Windows Console Notes

6.0 新版功能.

Until Click 6.0 there are various bugs and limitations with using Click on a Windows console. Most notably the decoding of command line arguments was performed with the wrong encoding on Python 2 and on all versions of Python output of unicode characters was impossible. Starting with Click 6.0 we now emulate output streams on Windows to support unicode to the Windows console through separate APIs and we perform different decoding of parameters.

Here is a brief overview of how this works and what it means to you.

Unicode Arguments

Click internally is generally based on the concept that any argument can come in as either byte string or unicode string and conversion is performed to the type expected value as late as possible. This has some advantages as it allows us to accept the data in the most appropriate form for the operating system and Python version.

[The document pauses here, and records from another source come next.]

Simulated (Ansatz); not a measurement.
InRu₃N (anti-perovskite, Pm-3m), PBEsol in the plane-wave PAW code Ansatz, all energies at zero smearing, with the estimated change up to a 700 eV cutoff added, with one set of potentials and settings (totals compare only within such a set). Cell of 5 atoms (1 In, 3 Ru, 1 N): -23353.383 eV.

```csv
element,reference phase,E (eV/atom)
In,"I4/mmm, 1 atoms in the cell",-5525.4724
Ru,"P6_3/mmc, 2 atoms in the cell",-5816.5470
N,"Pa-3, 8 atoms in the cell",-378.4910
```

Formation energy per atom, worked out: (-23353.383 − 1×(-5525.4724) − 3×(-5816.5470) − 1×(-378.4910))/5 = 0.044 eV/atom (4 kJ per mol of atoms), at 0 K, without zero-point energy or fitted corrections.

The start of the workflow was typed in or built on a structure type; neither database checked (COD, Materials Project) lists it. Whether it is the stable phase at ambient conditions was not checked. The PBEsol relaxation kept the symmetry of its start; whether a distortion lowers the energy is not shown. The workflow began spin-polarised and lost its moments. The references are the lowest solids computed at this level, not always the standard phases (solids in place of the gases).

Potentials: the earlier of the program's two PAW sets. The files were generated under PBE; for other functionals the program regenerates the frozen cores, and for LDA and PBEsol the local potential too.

For instance paths are left as bytes on Python 2 unless you explicitly tell it otherwise.

This caused some problems on Windows where initially the wrong encoding was used and garbage ended up in your input data. We not only fixed the encoding part, but we also now extract unicode parameters from sys.argv.

This means that on Python 2 under Windows, the arguments processed will most likely be of unicode nature and not bytes. This was something that previously did not really happen unless you explicitly passed in unicode parameters so your custom types need to be aware of this.

There is also another limitation with this: if sys.argv was modified prior to invoking a click handler, we have to fall back to the regular byte input in which case not all unicode values are available but only a subset of the codepage used for parameters.

Unicode Output and Input

Unicode output and input on Windows is implemented through the concept of a dispatching text stream. What this means is that when click first needs a text output (or input) stream on windows it goes through a few checks to figure out of a windows console is connected or not. If no Windows console is present then the text output stream is returned as such and the encoding for that stream is set to utf-8 like on all platforms.

However if a console is connected the stream will instead be emulated and use the cmd.exe unicode APIs to output text information. In this case the stream will also use utf-16-le as internal encoding. However there is some hackery going on that the underlying raw IO buffer is still bypassing the unicode APIs and byte output through an indirection is still possible.

This hackery is used on both Python 2 and Python 3 as neither version of Python has native support for cmd.exe with unicode characters. There are some limitations you need to be aware of:

  • this unicode support is limited to click.echo, click.prompt as well as click.get_text_stream.
  • depending on if unicode values or byte strings are passed the control flow goes completely different places internally which can have some odd artifacts if data partially ends up being buffered. Click attempts to protect against that by manually always flushing but if you are mixing and matching different string types to stdout or stderr you will need to manually flush.

Another important thing to note is that the Windows console's default fonts do not support a lot of characters which means that you are mostly limited to international letters but no emojis or special characters.